I recall a chapter in Jonathan Knee’s book, “Accidental Investment Banker” in which he discusses the burst bubble during the tech boom in ’01-’03. He mentions that there was a period where all the bankers who had tech clients became lacksadaisical in their dress since they had the ‘coolest’ clients (young 20-somethings who showed up to meetings in cargo shorts and flip flops). People were jealous that these bankers shed their ties and blazers in favor of khakis and button downs every day of the week. But, the blissful era of casual dress came to a screeching halt when the bubble burst. Bankers from all sectors began wearing suits to work every day of the week. Now, if you were dressed down, it meant you had no clients to advise and nothing to do (and subsequently, you were probably next on the chopping block).

From personal experience, I haven’t seen any bankers begin to dress down for any of our meetings. Hermes ties are still in full force, as are Ferragamo loafers and cufflinks. As much as I love the style of Justin Timberlake and the other pretty boys, I’d be pretty remiss if our bankers showed up to a meeting wearing a V-neck sweater, slim-cut trousers and a skinny tie. Maybe it’s just that Bulge Bracket traditional ‘upbringing’ but we know that presentation is everything in investment banking and that skinny Oxford button down with checkers is just not going to do it.

If you don’t like it, go work at GQ. You’ll probably be fired from your TTT bank in the next few months anyway.
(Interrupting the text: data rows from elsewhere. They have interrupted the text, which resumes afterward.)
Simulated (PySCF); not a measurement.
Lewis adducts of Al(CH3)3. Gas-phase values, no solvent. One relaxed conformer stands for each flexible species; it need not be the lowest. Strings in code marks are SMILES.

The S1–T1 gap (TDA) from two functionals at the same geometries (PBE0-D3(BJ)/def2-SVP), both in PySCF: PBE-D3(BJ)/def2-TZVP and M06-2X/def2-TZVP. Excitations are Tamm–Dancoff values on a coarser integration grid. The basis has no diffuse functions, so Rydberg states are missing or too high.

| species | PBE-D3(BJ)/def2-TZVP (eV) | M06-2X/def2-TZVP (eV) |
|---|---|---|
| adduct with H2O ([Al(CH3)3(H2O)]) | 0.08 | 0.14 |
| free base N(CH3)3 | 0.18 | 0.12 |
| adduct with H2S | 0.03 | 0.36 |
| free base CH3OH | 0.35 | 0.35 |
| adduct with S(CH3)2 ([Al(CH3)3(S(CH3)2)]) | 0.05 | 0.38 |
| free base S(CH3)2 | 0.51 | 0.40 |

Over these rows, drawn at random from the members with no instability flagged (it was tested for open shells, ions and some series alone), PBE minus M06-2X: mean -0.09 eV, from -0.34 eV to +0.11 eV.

The faint glow of my computer screen was the only light emanating from my section of the floor. Like clockwork, the lights had shut off yet again with no one to turn them on but me. Not even a janitor nor another soul was on the floor. I just finished the second season of “The Office”. My only friend at 3:42 am on a Wednesday morning was Steve Carrell (and ovguide.com) while I waited for colored copies of a Project California presentation to come off the press. Apathetic Associate took off at midnight, giving me strict instructions to wait for the books so I could methodically “flip” them to check for alignment issues, upside down pages and binding issues. This presentation was the real shit: metal, spiral bindings, full color, single sided, Failed Bank Colors in a heavy graded front and back cover. The CLIENT presentation. I moseyed along downstairs, inevitably running into other analysts on the way down to the 24-hour print center. The print staff allowed me to begin to flip the books right there and then as they came off the printer. Colors okay? Check. Pages in correct order? Check. Massive paper cut and dry hands from flipping 50-page pitch books? Check.

Forty five minutes later, I returned to my floor and dropped the massive stack of books onto Apathetic Associate’s desk. Naturally, I wouldn’t be allowed to go to this meeting as a lowly first year. I quickly shot off an e-mail to AA: “Books are done. I left them on your desk.”

I would return to the office just four hours later to the chipper sounds of my colleagues arriving in the morning.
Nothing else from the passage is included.